• Tag Archives Northern Clay Center
  • Clay Days

    Mid-Summer                                                                                   Waning Honey Flow Moon

    Five days of clay.  Whew.  What did I learn?  Well, I’m not holding my breath for that National Treasure for potting position when I turn 80.  Maybe by that time I’ll have learned how to center, raise a cylinder and throw a bowl.

    We’ve made some new friends, including our instructor and I learned a lot about the craft of pottery making, a lot that will be useful when touring at the MIA.  Kate developed enough confidence to move forward with the work.  I learned enough to tag along, though with low expectations.  It was an intensive process and a good one.

    We had a potluck today.  Kate and I took my two iron tea-pots and an assortment of tea cups.  Two Japanese potters on fellowship joined us, so I asked Rena what the bottom of my red, larger tea-pot said.  She looked at it, fingering the kanji, smiled and said, “Made in Japan!”  Oh.  I asked Naota what he thought of the U.S. and he said, “Comfortable.”  He comes from Tokyo and likes the slower pace of life here.

    One of the women in the class, Claire, has 25 years of pottery experience and a studio in the Northern Clay Center, another, Alisha, teaches pottery making in high school.  And so on.  Kate and I were at the opposite end of the learning spectrum.  We didn’t know enough to recognize that the class was for way advanced folks.  Still, seeing others with skills working and taking lessons from a master potter was a learning of its own.  At this level a lot of the instruction was on small technical aspects like really focusing on centering, or learning how to cut a tea-pot spout so the uncoiling of the clay in the kiln will move the spout to the right position. (You cut it at a 4:30.)

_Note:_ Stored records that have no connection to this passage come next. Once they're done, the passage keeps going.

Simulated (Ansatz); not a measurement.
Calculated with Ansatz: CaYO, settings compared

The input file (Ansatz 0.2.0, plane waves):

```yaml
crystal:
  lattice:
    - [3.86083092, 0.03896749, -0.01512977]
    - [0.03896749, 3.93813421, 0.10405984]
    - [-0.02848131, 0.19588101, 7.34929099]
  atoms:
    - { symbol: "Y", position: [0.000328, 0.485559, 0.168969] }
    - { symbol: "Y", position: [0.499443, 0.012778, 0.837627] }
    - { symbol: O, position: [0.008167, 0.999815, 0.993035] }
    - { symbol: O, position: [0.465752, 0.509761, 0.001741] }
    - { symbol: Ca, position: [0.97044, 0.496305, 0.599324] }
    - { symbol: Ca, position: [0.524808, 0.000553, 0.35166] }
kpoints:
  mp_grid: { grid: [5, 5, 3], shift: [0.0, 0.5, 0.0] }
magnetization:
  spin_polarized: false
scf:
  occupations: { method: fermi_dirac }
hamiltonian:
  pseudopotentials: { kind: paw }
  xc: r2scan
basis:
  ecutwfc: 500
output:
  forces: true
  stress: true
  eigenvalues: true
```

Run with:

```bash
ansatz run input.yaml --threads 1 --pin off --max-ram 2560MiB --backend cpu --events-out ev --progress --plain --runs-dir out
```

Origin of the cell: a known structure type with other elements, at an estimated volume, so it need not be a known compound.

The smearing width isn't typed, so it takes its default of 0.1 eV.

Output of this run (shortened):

    This was an immersion in another world, the world of potters, molding clay as our mutual ancestors have done for several thousand years.  A craft and an art tied to the earth and seasoned by fire, to know those who make pottery is a window in to our deep past, yet an activity still very much in the present.


  • Steamed Dumplings Stuffed With Yak

    78  bar steady  30.03  0mph ENE dew-point 56  Summer, warm and sunny

    Waning Gibbous Thunder Moon

    A trifecta.  In to Minnehaha.  Back to Andover.  In to Kenwood.  Back to Andover.  In to Sierra Club and the MIA.  Back to Andover.  Geez.  As I said, I gotta check with my scheduler.

    Katarina is an intern from east Germany, Jena.  We folded letters and surveys to candidates for Minnesota House races.  She’s a bright young lady whose lucky boyfriend lives here.  They both study political science and enjoy comparing US and German culture/society.  She gave the example of her parents:  “They have never worried.  They have no debt.  They live modestly.”  She said her mother was not allowed to finish high school in the old East German regime because her husband was a mathematics professor.  If you had an intellengentsia in the home, you also had to have a proletarian.  Odd logic, even for Marxists.

    After doing the mailing, I called about half a list of candidates who received the survey by e-mail last Friday.  This was just a reminder call.  Margaret Levin cajoled me into making phone calls and I’m glad she did.  It wasn’t so bad.  Of course, these were all friendly folk, too.

    Across the street from the Sierra Club is the Himalaya, a Nepalese restaurant.  It was noon, so I stopped in for steamed dumplings stuffed with yak and a tasty sauce.  The next course was a soup with potatoes, black-eyed peas and bamboo shoots.  Nan accompanied this dish.  Hmmm.  I enjoy finding these small ethnic places and sampling cuisine from countries I have not visited.  Food is one of the fastest ways into a culture, even faster, because more immediate, than language.

    I discussed purchasing a Nepalese thangka with the owner.  When I said I would like a Yamatanka, he said, “Oh, you like Yama?” He stuck his tongue out and down, Yama’s typical presentation. “Yes,” I said.  “Scary.”  I’ll speak with him about it again when I go in to the Sierra Club political committee meeting next Wednesday.

    Before I went to the Sierra Club, I stopped at the Northern Clay Center and picked up a small plate.  It is my intention, over the next few years, to replace our Portmerion with unmatched pieces from many potters.  This is the fifth or sixth acquistion so far.

    Each quarter I define a retreat.  It can be brief, three days or so, and it can be long, like the stay in Hawai’i.  I find I need to punctuate my normal routine with these caesuras or I get stale.  This habit began when I was in the ministry and I’ve found it a good carry over, so I’ve continued it.  Here’s my retreat for the fall quarter:

    7/22/08   No traveling for this retreat.  I will take two weeks and stop writing, stop using the internet (except for the blog and e-mail) and study books on novel craft.  In this retreat I will create a reading program and a writing program that will guide my work for the next ten years.